Can you use the Visual Studio memory profiler to see what is leaking and what is rooting it?

Clockwork-Muse commented 1 year ago

// volumeitems.Add(volume)

volumeitems isn't in your code listing, and is potentially implied to be outside the entire scope. Are you doing something like getting the management data in a loop? Also, the current code sample is implying volume info is outliving what is the probable owner.

Besides the request for a profiling run, we'd also like to see a more developed repro/larger sample of code, because there may be a more local explanation for the leak.

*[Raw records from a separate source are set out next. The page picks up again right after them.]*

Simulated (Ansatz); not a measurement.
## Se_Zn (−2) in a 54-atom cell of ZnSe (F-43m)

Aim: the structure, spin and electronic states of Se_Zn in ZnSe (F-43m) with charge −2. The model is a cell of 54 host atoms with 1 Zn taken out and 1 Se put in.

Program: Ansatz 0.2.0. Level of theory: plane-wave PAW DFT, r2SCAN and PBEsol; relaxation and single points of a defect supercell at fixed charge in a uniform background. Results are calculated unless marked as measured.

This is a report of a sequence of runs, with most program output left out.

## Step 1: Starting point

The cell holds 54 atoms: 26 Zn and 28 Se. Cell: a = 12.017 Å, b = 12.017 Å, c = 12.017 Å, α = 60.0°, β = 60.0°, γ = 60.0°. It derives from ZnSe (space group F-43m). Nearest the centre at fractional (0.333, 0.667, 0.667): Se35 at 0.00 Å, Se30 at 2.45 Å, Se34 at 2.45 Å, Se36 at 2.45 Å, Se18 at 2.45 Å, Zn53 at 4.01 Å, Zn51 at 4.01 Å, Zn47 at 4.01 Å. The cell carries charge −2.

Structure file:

wzm199309 commented 1 year ago

@Clockwork-Muse as simple as it can repro, any new worker service app who call this code can bump memory without a minute:

using Microsoft.Extensions.Logging;
using System.Management;

namespace MemoryLeakApp
{
    public class Worker : BackgroundService
    {
        private readonly ILogger<Worker> _logger;

        public Worker(ILogger<Worker> logger)
        {
            _logger = logger;
        }

        protected override async Task ExecuteAsync(CancellationToken stoppingToken)
        {
            while (!stoppingToken.IsCancellationRequested)
            {
                GetAllDriveStatus();
                _logger.LogInformation("Worker running at: {time}", DateTimeOffset.Now);
                await Task.Delay(1000, stoppingToken);
            }
        }

        /// <summary>
        /// Return all drives status as stated in <see cref="SQLDriveStatus"/>
        /// </summary>
        /// <returns>list of drive status</returns>
        public static void GetAllDriveStatus()
        {
            // List<ManagementObject> volumeitems = new List<ManagementObject>();

            try
            {
                using (ManagementClass volumeClass = new ManagementClass("\\\\.\\Root\\Microsoft\\Windows\\Storage" + ":MSFT_Volume"))
                {
                    if (volumeClass != null)
                    {
                        using (ManagementObjectCollection volumes = volumeClass.GetInstances())
                        {
                            if (volumes != null)
                            {
                                foreach (ManagementObject volume in volumes)
                                {
                                }
                            }
                        }
                    }
                }
            }
            catch (Exception ex)
            {
                // swallow the exception as status will updated every 1hr
            }

            // filter out invalid volumes which do not have drive letter
            // but for cluster env found status, it is needed for UX to consume
        }
    }
}
Clockwork-Muse commented 1 year ago

Without profile info, it's impossible to know whether it's an actual leak, or whether it's just growth allowed because it hasn't hit process limits (ie, GC just hasn't run yet).

That aside, I'm still recommending you transform and filter during the gather, not afterwards, so that you don't have instances outliving their potential owner.

wzm199309 commented 1 year ago

@carlossanlop @Clockwork-Muse
image

gc-dump show unrecycled objects, I can share gc-dump file if anywhere I can upload it.

Clockwork-Muse commented 1 year ago

ManagementObject implements Dispose(). Your code sample is leaking those, assuming iterating through them that way makes you the "owner". If not, they shouldn't outlive their container instance.

wzm199309 commented 1 year ago

@Clockwork-Muse I didnt get it, what should we do in this code sample to avoid leaking ?

danmoseley commented 1 year ago

@wzm199309
to investigate this we'd need a stand-alone minimal repro program.

Also I recommend you profile it yourself to see what is actually leaking and why and share the result.

wzm199309 commented 1 year ago

@danmoseley the code I pasted is a vanilla repro, it will only take 30 seconds for you to set up and repro.

ericstj commented 2 months ago

triage: not a regression from previous .NET version but still an important issue to investigate.